Tuesday, July 1st, 2025

Post-heroic Leadership

Had coffee this morning with Allan Cohen, Distinguished Professor of Global Leadership at Babson College. Cohen and his co-author, David Bradford (now Dean of the Executive Program on Leadership at Stanford’s Graduate School of Business) originated a key distinction we make in the book – between heroic and post-heroic leadership. (This distinction first appeared in their 1984 book, Managing for Excellence).

In Managing for Excellence (focusing on team leadership for middle managers) and their more recent book, Power Up (focusing on team leadership for senior managers), Bradford and Cohen identify two forms of “heroic” leadership, which they call the Technician and the Conductor, and a post-heroic form of leadership they call the Developer. Although they don’t use an explicit developmental framework, like that found in Leadership Agility (see previous post), the characteristics they ascribe to their Technician line up perfectly with our Expert level, their Conductor lines up with our Achiever level, and their Developer encompasses our Catalyst level and certain aspects of our Co-Creator level. (The central story that runs throughout Power Up seems to capture a senior team leader’s transition from the Achiever to the Catalyst level).
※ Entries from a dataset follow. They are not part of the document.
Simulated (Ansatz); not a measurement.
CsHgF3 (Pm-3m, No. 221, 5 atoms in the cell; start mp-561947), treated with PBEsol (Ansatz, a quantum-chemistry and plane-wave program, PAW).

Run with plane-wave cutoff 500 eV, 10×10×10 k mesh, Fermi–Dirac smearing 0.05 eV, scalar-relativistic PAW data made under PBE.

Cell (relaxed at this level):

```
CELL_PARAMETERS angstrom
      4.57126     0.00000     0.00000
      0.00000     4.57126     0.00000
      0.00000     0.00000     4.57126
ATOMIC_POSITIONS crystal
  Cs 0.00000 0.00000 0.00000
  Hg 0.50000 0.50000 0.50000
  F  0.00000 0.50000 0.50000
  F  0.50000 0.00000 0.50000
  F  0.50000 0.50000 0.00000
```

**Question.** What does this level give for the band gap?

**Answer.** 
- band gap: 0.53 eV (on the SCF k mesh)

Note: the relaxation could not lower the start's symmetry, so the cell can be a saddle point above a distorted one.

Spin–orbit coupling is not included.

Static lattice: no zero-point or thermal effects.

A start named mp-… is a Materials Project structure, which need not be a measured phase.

Research we consulted in writing the book indicates that about 90% of today’s managers operate from a heroic leadership mindset. That is, they assume sole responsibility for setting their organization’s objectives, coordinating subordinates, and managing their performance. Heroic leadership can be highly effective in certain situations. However, in today’s complex, rapidly changing business environment, heroic leadership overcontrols and underutilizes subordinates.

In this new century, sustained success will require post-heroic leadership. Leaders who operate at these levels of agility retain the ultimate authority and accountability that come with any formal leadership role – but they also work to create highly participative teams and organizations characterized by shared commitment and responsibility.